Mark Rothko: From the Inside Out
Yale University Press
Mark Rothko.
Chances are that if you have a remote interest in art related matters and visited modern galleries within the last two decades, you would have had the mesmerizing experience that only unfolds its full grandeur in the third dimension, i.e. a Rothko painting.
Mark Rothko: From the Inside Out is Christopher Rothko, i.e. his son’s approach to his oeuvre, which is not further wondrous given that he gave up his academic pursuits to curate his father’s legacy.
The book is a collection of critical essays circled around Rothko’s paintings and its undoubtedly immense impact on the recipients.
What is interesting is that Christopher Rothko manages to debunk many of the myths that surround his old man, who committed suicide in 1970, and illustrated that at the core Rothko’s approach to painting was one of hope and at times aesthetically fragile instead of overly trying to be aggressive.
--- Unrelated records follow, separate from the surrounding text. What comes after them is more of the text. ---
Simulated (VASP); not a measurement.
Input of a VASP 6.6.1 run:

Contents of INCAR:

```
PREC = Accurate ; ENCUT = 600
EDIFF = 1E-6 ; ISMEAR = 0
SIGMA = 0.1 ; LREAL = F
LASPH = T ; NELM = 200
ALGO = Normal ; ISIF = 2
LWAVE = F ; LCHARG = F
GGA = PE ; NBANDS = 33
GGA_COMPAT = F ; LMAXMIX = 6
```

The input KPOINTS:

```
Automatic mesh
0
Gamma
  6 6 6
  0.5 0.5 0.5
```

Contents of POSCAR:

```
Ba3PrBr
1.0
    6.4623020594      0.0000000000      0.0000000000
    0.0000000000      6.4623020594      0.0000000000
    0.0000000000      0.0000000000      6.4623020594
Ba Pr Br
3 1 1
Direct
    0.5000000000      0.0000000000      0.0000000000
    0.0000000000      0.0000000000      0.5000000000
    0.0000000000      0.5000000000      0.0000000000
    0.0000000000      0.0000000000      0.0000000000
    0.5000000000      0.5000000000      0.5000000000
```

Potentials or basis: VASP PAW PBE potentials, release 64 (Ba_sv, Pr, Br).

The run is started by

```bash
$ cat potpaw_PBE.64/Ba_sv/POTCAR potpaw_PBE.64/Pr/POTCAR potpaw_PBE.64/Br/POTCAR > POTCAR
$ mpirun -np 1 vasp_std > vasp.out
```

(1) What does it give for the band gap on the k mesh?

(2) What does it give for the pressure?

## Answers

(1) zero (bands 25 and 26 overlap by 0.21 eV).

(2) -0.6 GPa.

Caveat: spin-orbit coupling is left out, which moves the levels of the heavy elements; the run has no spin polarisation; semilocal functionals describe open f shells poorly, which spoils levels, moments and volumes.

The personal approach of Christopher Rothko when he details his old man’s techniques and sheds light on inspirations and passions in a straight forward matter-of-factly manner substantiated by in-depth stories that other books on Rothko are devoid of.
I found the chapters detailing Rothko’s infatuation with music and abstract expressionism particularly enlightening as well as the fact that Rothko wrote extensively throughout the 1930s and 40s.
The book is a fluid, intriguing reference piece and effortlessly points out where interpretations of the art world get it wrong.